Advanced filters#

dataset provides two methods for running queries: table.find() and db.query(). The table find helper method provides limited, but simple filtering options:

results = table.find(column={operator: value})
# e.g.:
results = table.find(name={'like': '%mole rat%'})

A special form is using keyword searches on specific columns:

results = table.find(value=5)
# equal to:
results = table.find(value={'=': 5})

# Lists, tuples and sets are turned into `IN` queries:
results = table.find(category=('foo', 'bar'))
# equal to:
results = table.find(value={'in': ('foo', 'bar')})

The following comparison operators are supported:

Operator

Description

gt, >

Greater than

lt, <

Less than

gte, >=

Greater or equal

lte, <=

Less or equal

!=, <>, not

Not equal to a single value

in

Value is in the given sequence

notin

Value is not in the given sequence

like, ilike

Text search, ILIKE is case-insensitive. Use % as a wildcard

notlike

Like text search, except check if pattern does not exist

between, ..

Value is between two values in the given tuple

startswith

String starts with

endswith

String ends with

Querying for a specific value on a column that does not exist on the table will return no results.
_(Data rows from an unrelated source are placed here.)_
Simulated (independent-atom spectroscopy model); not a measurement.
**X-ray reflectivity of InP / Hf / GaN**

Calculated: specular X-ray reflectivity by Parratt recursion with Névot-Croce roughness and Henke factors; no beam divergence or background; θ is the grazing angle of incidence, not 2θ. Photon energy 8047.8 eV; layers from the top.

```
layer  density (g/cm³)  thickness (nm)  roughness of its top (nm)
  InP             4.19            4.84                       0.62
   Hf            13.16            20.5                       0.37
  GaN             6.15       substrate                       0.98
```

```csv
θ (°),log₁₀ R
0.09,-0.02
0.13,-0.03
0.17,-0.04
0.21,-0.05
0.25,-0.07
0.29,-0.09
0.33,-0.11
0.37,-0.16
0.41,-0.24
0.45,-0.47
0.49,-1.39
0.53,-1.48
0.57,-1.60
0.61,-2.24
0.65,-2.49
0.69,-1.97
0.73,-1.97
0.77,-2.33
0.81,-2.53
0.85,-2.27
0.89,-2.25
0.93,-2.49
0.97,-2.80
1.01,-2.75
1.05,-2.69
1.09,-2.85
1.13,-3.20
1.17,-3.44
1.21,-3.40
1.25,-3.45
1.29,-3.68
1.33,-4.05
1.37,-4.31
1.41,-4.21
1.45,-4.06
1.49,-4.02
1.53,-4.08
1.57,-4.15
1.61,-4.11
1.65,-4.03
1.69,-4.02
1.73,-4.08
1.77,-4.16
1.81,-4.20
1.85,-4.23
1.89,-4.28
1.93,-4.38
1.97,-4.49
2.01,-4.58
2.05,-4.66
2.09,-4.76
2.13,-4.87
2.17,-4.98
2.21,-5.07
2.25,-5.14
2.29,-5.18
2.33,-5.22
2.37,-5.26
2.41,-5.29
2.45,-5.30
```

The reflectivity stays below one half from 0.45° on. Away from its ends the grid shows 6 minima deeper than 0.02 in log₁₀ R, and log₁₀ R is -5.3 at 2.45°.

You can also pass additional SQLAlchemy clauses into the table.find() method by falling back onto the SQLAlchemy core objects wrapped by dataset:

# Get the column `city` from the dataset table:
column = table.table.columns.city
# Define a SQLAlchemy clause:
clause = column.ilike('amsterda%')
# Query using the clause:
results = table.find(clause)

This can also be used to define combined OR clauses if needed (e.g. city = ‘Bla’ OR country = ‘Foo’).

Queries using raw SQL#

To run more complex queries with JOINs, or to perform GROUP BY-style aggregation, you can also use db.query() to run raw SQL queries instead. This also supports parameterisation to avoid SQL injections.

Finally, you should consider falling back to SQLAlchemy core to construct queries if you are looking for a programmatic, composable method of generating SQL in Python.